The US Federal Bureau of Investigations (FBI) has sent agents to the Philippines to investigate allegations of bribery involving Japanese gaming firm Universal Entertainment and former execs of the Philippine Amusement and Gaming Corporation (PAGCOR). On Saturday, Reuters – which originally reported the bribery allegations in November – reported that agents from the FBI’s Las Vegas office had been in Manila for a week, working with the local National Bureau of Investigation (NBI), which has been tasked with its own investigation of the brouhaha. A source said the NBI is set to deliver an interim report on its work next week, but is also expected to ask for more time in which to complete its investigation.
In case you’re just joining us, the allegations surround $40m that Universal Entertainment transferred to Rodolfo Soriano, an associate of former PAGCOR boss Ephraim Genuino. The funds were allegedly intended to ensure Universal’s Philippine subsidiary Tiger Resorts would receive concessions regarding foreign ownership of Philippines-based businesses and land-use issues connected with Tiger’s resort-casino project in the Entertainment City complex being built on Manila Bay.

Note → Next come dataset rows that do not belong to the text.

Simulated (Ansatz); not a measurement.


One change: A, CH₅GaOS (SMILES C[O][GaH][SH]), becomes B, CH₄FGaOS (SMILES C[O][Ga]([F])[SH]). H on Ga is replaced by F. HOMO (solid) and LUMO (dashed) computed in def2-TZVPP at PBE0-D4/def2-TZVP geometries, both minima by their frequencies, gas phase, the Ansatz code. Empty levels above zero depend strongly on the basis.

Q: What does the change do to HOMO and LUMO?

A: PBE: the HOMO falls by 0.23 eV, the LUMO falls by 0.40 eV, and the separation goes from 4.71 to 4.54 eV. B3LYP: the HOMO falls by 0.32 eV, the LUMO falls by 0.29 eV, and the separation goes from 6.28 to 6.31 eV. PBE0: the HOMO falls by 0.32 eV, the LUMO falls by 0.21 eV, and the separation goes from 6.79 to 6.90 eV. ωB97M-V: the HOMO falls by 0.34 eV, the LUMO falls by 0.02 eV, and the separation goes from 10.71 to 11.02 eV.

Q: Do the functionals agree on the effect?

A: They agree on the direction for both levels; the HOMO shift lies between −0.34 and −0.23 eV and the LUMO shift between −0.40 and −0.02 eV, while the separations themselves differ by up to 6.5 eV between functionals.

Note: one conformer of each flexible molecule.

The FBI’s interest stems from the fact that the payments were made via Aruze USA, a US-based Universal subsidiary set up to handle Universal boss Kazuo Okada’s sizable holdings in Wynn Resorts. Until last February, Okada was Wynn Resorts’ single largest shareholder, but Okada and Wynn boss Steve Wynn reportedly fell out over Okada’s desire to build his Manila casino. In addition to the two countries’ law enforcement agencies, the Nevada Gaming Control Board and both houses of the Philippines congress are also looking into the matter. Universal itself is conducting its own investigation, and has filed suit against three former employees it accuses of making unauthorized money transfers, and also against Reuters for “biased and unfair reporting.”
PAGCOR REMIT UP 18% THROUGH FIRST 11 MONTHS OF 2012
On a more positive note, PAGCOR announced it has remitted P12.18b (US $446.2m) to the Bureau of Treasury over the first 11 months of 2012, an 18% improvement over the same period in 2011. By law, PAGCOR is required to pay 5% of its net earnings in franchise tax to the Bureau of Internal Revenue, while half the remaining sum goes to the treasury. The rest is split between various other government agencies. The Philippine Star quoted current PAGCOR chairman Cristino Naguiat Jr. saying earnings had risen 16% to P31.16b ($767.3m) over the first three quarters of 2012. The bulk of this (P21.04b) comes from 13 Casino Filipino establishments and four licensed casinos. Of this P21b, PAGCOR’s casinos accounted for P14.92b, while the satellites, VIP clubs and arcades added P6.12b.